1. Mix the Spices: In a bowl, combine chili powder, smoked paprika, cayenne pepper, and a pinch of kosher salt.

2. Cook the Vegetables: Heat the extra virgin olive oil in a skillet over medium-high heat. Add the chopped yellow onion and cook until soft, about 5 minutes. Add the corn, chopped garlic, 1 teaspoon of the spice mix, and season with salt and black pepper. Cook until the corn is softened, approximately 5 minutes.

3. Create the Creamy Base: Reduce the heat to low. Mix in the cream cheese until melted and creamy. Stir in the sour cream. Cook until warmed throughout. If desired, thin the dip with a bit of milk.

4. Prepare the Spicy Butter: In a separate skillet, melt the salted butter until golden. Mix in 3 teaspoons of the spice mix, plus a pinch of chili flakes and salt. Cook for another minute, then remove from heat.

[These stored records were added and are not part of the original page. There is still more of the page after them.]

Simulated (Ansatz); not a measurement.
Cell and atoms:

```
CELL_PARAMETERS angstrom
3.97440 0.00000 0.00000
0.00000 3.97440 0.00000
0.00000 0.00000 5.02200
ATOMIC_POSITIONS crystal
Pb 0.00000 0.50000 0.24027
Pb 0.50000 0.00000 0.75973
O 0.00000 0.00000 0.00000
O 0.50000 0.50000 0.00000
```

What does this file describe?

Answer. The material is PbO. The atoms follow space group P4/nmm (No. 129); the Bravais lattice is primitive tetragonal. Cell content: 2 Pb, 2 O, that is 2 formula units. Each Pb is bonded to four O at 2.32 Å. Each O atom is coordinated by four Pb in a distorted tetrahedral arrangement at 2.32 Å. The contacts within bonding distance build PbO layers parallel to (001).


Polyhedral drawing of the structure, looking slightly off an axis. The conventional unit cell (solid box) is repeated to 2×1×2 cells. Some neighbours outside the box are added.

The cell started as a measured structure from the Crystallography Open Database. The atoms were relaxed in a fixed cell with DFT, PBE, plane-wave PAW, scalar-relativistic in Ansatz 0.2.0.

5. Make the Lime Mayo: Mix the olive oil mayo (or Greek yogurt) and fresh lime juice with a pinch of salt.

6. Assemble the Dip: Spoon the dip into a wide serving bowl. Top with the grilled corn kernels and drizzle the lime mayo and spicy butter over the corn. Sprinkle crumbled cotija cheese and chopped cilantro on top. Serve with plenty of chips for scooping!